The Penguin Archive Project has revealed some fascinating details in the history of Penguin Books, such as the story of their ‘secret editor’ as reported in the Telegraph.
Eunice Frost became an editor at Penguin in the late 1930s and went on to be its first female director. Along with the firm’s founder, Allen Lane, she revolutionised the way we read by making good writing accessible to anyone for the price of a packet of cigarettes. So much was she the guiding spirit of the historic house that its penguin mascot and logo is named ‘Frostie’ after her. In 1958 she became the first woman in publishing to be awarded an OBE for services to literature.
Yet her name never appeared on any book, and even those who knew her well are still in the dark about the specifics of her life and the causes of her chronic regret.
Beyond ‘secret’ editing she also generated original writings, poetry and paintings. A somewhat sarcastic view of identity is presented in her work:
If only I could get a small advance
You bet I’d go straight to the South of France —
You need a lot more for the USA
Than any publisher will give away.
Oh to be Shaw — or even Graham Greene
They are twice damned and still show on the screen.
I hear the Council’s puffed you in Peru,
That’s nothing to my puffing up of YOU,
And anyway the whole thing’s just a plot
To make us think we’re someone when we’re not.
She clearly struggled with how to judge quality when reflecting upon market demand. Penguin appears to have been founded upon the concept that valuable information still can be delivered in affordable packages — quantity should not have to require a lack of quality — so the job of an editor there was particularly important.
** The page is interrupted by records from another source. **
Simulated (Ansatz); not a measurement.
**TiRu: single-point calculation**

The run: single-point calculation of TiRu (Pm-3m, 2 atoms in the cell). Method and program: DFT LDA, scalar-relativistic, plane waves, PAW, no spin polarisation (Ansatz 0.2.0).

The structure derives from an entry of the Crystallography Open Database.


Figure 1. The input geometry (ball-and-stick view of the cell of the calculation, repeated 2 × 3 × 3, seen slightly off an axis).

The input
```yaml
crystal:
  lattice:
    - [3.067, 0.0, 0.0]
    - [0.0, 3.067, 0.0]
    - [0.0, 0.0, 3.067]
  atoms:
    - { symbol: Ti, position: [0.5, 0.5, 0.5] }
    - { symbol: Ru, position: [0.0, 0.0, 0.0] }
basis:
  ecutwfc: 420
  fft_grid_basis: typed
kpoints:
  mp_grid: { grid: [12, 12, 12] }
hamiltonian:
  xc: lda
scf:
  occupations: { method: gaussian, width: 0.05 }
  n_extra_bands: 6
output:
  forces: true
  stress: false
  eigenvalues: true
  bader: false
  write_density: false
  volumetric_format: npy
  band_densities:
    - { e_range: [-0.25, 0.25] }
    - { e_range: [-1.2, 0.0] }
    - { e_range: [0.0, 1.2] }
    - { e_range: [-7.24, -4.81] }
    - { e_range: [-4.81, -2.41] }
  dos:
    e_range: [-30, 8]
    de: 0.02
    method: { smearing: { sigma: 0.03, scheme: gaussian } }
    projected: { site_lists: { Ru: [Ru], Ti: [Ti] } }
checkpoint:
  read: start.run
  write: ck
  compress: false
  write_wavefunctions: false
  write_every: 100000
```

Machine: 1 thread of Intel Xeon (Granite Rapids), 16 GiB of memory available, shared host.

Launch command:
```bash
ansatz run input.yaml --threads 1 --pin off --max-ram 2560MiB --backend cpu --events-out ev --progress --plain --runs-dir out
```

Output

In 1935 Allen Lane, then a director of his family’s publishing firm, The Bodley Head, was returning from a visit to see Agatha Christie in Devon when he decided to buy something to read. Scanning the shelves of the shop at Exeter railway station, he found nothing but pulp fiction and reprints of Victorian novels. At that point paperbacks were synonymous with those genres; high-quality fiction came in hardback form.
Lane determined to produce the same fare with soft covers (for sixpence a volume), and to make it available in stations and chain stores, thereby creating a democracy of reading from which civilisation has never looked back
This view of Penguin’s history reminds me of a poetry magazine that was started in 1909 in London. Harold Monro of the Poetry Bookshop in London was the Poetry Review’s founder and first editor.
Published by the Society and sharing its aim of “helping poets and poetry thrive in Britain today” — a declaration of intent towards all schools and groups of poetry, not merely the fashionable or metropolitan…
Although a respected editor at the time his work is far less known than those who followed his vision (e.g. Harriet Monroe of Chicago) and is probably forgotten by most. This new review of Penguin Books history might bring the story of quiet yet influential editors back into focus. Penguin started 20 years later but like the Poetry Review they relied on someone special to find message integrity among authors that could innovate independently from market demand and influence.